Many roads lead to the same destination, and while it is unquestionably thrilling to receive word that you've been accepted for publication, lets face it: competition is stiff. As well, if you happen to write out of genre or in an experimental style that is not currently popular, odds increase that a good editor will hesitate to take the risk in publishing your work.

One of the boons of our age, however, is the increasing frequency with which it has become easier and less expensive to opt for publishing your work yourself. Some believe that if you go this route, there is a strong possibility that your self-published book will never be published by a full-fledged publishing company. However, recent trends on several self-publishing sites demonstrate that this is not at all te case - in fact, some even argue that self-publishing a successful work demonstrates marketability and increases your odds of being picked up by a press or publisher. An additional plus - you have complete control of the layout, appearance and content of your book.
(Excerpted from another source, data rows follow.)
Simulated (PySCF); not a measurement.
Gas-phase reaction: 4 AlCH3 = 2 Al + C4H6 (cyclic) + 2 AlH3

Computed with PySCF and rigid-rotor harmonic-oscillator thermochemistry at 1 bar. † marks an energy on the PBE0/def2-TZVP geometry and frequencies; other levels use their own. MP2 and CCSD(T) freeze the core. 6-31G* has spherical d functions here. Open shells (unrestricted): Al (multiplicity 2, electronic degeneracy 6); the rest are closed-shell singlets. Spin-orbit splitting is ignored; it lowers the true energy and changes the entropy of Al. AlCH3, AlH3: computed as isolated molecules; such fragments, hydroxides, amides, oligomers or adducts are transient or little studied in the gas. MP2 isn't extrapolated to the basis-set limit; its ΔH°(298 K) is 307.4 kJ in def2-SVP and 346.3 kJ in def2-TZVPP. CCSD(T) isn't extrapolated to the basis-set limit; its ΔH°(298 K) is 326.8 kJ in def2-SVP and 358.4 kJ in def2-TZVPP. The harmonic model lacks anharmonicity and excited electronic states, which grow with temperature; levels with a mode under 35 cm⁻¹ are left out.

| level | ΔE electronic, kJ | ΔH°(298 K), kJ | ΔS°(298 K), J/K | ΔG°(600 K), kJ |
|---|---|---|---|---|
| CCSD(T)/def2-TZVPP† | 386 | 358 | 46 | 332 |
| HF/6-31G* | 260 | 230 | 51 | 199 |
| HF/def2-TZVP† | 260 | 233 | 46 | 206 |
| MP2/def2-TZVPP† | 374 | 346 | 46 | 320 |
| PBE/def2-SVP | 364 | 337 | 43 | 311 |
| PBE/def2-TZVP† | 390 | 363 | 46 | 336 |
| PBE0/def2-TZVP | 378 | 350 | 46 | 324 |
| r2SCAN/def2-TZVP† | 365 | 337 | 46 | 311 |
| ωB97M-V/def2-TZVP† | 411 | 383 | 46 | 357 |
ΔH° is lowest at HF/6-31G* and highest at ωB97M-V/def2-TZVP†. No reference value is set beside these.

Self-Publishing Options: Print, On Demand and E-Books

There are numerous small, independent book publishers that will assist you in self publishing your own work. This route is particularly attractive if you’re willing to do significant amounts of self-promotion and a lot of legwork. Generally, there is a minimum quantity required for print.

Additionally, many sites currently exist which support 'on-demand publication'. Your profit margin is noticeably smaller with the price of your book offsetting the cost of each copy. However this assures that you print only what you sell.

E-books remain yet another option.

Design and the Elements of Style

Perhaps the trickiest element in publishing your own work is rendering something that is professional both in design and quality. A few tips:

1) To make your book as professional and attractive as possible, spend time on the design.

2) Include your own artwork if you are particularly creative. Pay attention to balance and design for your cover, while keeping in mind that most volumes of poetry trend towards the simple, and even unadorned, cover.

3)Utilize simple, legible font such as Times New Roman, Arial or Sans Serif. No swirling script embellishments here - the focus should be on your work and unhampered with distractions.

And it goes without saying that now is not the time to abandon your spellchecker!